The bottom resume format is one that I recently suggested was not good for the 21st century. For that matter, it wasn't good in the last century either.

I was asked if the bottom example was the only format that is ineffective.  The person who asked this question paid for "professional" resume assistance before they came to me and he/she has not been getting desired results in their job search.

The top example is not the resume of the person who asked this question.  This resume sample is one that I found on a professional resume writing website posted as a sample of the writer's work.  

This format was good in the 1980s and 1990s.  Times have changed. We're in a different century now and the rules of the game have changed.  

While this format is nice looking, it is very ineffective for many reasons.  I chose this example because I see resumes like this come to my own Inbox every day.

This is a tidbit of my resume writing advice.

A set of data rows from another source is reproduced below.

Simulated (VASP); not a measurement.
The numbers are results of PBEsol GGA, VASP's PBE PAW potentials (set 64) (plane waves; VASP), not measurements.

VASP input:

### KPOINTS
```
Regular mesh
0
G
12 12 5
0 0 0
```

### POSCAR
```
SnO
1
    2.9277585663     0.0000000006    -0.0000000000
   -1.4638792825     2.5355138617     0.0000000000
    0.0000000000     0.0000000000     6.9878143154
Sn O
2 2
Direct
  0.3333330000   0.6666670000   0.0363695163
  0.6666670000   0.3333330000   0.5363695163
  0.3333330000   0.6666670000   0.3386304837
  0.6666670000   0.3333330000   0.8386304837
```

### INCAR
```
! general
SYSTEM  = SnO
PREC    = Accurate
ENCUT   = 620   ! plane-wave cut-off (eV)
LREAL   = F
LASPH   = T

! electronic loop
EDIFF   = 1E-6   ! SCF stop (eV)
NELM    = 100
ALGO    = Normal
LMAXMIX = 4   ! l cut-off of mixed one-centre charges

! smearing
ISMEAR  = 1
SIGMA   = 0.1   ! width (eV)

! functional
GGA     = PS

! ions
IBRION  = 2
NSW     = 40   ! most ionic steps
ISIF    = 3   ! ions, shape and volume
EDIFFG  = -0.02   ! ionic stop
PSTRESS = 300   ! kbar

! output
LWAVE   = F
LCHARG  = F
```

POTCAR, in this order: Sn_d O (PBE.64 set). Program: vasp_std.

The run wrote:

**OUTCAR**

You have 10-15 seconds to communicate:

  • Who you are
  • Where you are
  • How someone can communicate with you
  • What you’re great at
  • How you’re educated
  • How you’re credentialed
  • What you do today

Ideally this is accomplished on the first ½ to 2/3 of page 1 of your resume.  This is the first 2/3 of a resume that came to me yesterday. If you don’t know how to do this yourself, get help.

Bad Resume Format

Resume writing is a complex topic.  This is especially true if you are a technology professional. Your resume needs to be a blend of Technical Writing, Business Writing and Creative Writing.  

Too much of any particular ingredient and your resume will likely be ineffective.  If you choose to work with a resume writer or a resume coach, determine if this person's clients have achieved desired results lately.